[PATCH v4 1/4] ftrace: Implement fs notification for tracing_max_latency

From: Viktor Rosendahl
Date: Fri May 17 2019 - 16:36:50 EST


This patch implements the feature that the tracing_max_latency file,
e.g. /sys/kernel/debug/tracing/tracing_max_latency will receive
notifications through the fsnotify framework when a new latency is
available.

One particularly interesting use of this facility is when enabling
threshold tracing, through /sys/kernel/debug/tracing/tracing_thresh,
together with the preempt/irqsoff tracers. This makes it possible to
implement a user space program that can, with equal probability,
obtain traces of latencies that occur immediately after each other in
spite of the fact that the preempt/irqsoff tracers operate in overwrite
mode.

This facility works with the hwlat, preempt/irqsoff, and wakeup
tracers.

This patch also add four new tracepoints, for entering/exiting
__schedule() and do_idle(). Those tracepoints are needed to disable
and enable the notificaton facility because we cannot wake up the
workqueue from these critical sections without risking a deadlock.
Similar problems would also arise if we try to schedule a tasklet,
raise a softirq, or wake up a kernel thread.

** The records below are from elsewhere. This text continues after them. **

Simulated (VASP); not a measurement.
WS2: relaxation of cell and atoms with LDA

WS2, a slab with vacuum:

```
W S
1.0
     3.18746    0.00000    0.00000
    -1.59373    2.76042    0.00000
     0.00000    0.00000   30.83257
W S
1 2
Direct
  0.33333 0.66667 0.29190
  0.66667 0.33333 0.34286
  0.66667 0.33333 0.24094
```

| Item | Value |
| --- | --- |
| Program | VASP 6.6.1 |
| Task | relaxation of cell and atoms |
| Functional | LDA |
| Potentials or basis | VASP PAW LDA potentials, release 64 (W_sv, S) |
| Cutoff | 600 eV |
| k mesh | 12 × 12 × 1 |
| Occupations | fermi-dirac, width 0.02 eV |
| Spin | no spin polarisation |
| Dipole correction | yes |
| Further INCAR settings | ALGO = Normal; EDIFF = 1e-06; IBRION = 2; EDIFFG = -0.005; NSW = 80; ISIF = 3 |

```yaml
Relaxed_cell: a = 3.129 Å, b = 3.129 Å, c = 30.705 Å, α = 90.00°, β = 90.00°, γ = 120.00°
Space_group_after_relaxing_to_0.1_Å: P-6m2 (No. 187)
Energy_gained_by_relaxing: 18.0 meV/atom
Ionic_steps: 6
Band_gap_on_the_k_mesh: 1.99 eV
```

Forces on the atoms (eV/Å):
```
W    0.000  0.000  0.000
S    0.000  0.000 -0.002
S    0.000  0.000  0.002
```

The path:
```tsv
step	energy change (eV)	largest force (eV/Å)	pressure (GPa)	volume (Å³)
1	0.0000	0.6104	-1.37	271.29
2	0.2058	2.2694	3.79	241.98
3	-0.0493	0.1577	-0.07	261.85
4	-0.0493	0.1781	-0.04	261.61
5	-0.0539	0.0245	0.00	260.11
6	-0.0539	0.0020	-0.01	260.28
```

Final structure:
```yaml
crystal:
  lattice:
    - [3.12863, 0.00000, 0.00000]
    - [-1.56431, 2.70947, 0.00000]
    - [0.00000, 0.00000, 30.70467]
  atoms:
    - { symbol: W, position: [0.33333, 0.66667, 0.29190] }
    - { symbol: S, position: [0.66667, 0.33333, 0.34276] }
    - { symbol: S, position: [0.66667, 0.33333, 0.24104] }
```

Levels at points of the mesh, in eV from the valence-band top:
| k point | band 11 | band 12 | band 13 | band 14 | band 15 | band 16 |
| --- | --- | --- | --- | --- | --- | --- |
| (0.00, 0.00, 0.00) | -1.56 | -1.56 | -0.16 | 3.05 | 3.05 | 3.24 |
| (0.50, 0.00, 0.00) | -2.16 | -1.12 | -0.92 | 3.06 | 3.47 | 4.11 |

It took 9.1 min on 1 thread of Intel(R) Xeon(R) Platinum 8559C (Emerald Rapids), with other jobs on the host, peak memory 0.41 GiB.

If a notification event would happen in the forbidden sections, we
schedule the fsnotify work as soon as we have exited
do_idle()/__schedule().

Signed-off-by: Viktor Rosendahl <viktor.rosendahl@xxxxxxxxx>
---
include/trace/events/power.h | 40 +++++++++
include/trace/events/sched.h | 40 +++++++++
kernel/sched/core.c | 2 +
kernel/sched/idle.c | 2 +
kernel/trace/trace.c | 168 ++++++++++++++++++++++++++++++++++-
kernel/trace/trace.h | 12 +++
kernel/trace/trace_hwlat.c | 4 +-
7 files changed, 265 insertions(+), 3 deletions(-)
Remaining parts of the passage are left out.